Saturday, December 19, 2009

Pecan Upside Down Cakes



















 Pecan Upside Down Cakes

2/3 cup packed brown sugar
1/2 cup butter
1/3 cup honey
1 ½ cups coarsely chopped pecans
1 tsp. finely shredded orange peel
2 ½ cups all-purpose flour
1 tsp. baking powder
1/2 tsp. baking soda
1/2 tsp. salt
3 eggs
2 cups granulated sugar
1 cup vegetable oil
8 ounces sour cream
2 tsp. vanilla
Orange peel curls (optional)

1.    Preheat oven to 350. Lightly coat 12 jumbo muffin cups with nonstick spray for baking; set aside.


2.    In a medium saucepan, combine brown sugar, butter, and honey. Cook and stir over medium heat or until smooth. Remove from heat. Stir in pecans and shredded orange peel; set aside.


3.    In a medium bowl, stir together flour, baking powder, baking soda, and salt; set aside.


4.    For batter, in a large bowl, combine eggs and sugar. Beat with an electric mixer on medium to high speed for about 3 minutes or until the mixture is thick and lemon colored. Add oil, sour cream, and vanilla; beat until combined. Gradually add flour mixture, beating on low speed until smooth.

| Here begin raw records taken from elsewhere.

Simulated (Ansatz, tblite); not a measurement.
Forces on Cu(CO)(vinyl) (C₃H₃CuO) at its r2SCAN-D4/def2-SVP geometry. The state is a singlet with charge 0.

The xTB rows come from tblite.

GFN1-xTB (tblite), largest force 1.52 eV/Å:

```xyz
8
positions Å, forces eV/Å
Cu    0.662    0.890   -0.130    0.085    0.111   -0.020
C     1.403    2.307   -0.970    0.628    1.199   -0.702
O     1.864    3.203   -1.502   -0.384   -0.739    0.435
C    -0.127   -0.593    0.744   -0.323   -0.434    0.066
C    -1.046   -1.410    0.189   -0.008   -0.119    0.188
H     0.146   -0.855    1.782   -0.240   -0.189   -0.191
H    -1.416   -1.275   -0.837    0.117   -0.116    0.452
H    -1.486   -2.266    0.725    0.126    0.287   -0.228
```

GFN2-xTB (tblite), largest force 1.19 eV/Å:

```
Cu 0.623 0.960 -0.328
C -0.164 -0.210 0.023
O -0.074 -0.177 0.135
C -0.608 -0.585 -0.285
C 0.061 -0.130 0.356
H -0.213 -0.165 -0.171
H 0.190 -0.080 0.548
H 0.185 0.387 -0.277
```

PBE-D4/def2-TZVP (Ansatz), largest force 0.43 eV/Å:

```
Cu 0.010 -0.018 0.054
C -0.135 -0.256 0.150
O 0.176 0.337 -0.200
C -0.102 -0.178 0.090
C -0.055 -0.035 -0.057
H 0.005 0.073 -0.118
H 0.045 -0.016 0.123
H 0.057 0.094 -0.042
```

5.    Place 2 tbsp. of the pecan mixture in the bottom of each muffin cup. Spoon a heaping 1/3 cup of the batter into each cup. Place muffin pans on a foil-lined baking sheet.


6.    Bake for 25-30 minutes or until a toothpick inserted in center comes out clean. Cool in muffin pans on wire racks for 5 minutes. Using a sharp knife or narrow metal spatula, loosen edges of cakes from sides of muffin cups. Invert cakes on to wire racks lined with wax paper. Spoon any pecan mixture remaining in the muffin cups on to cakes. If desired, garnish with orange peel. Serve warm or cool.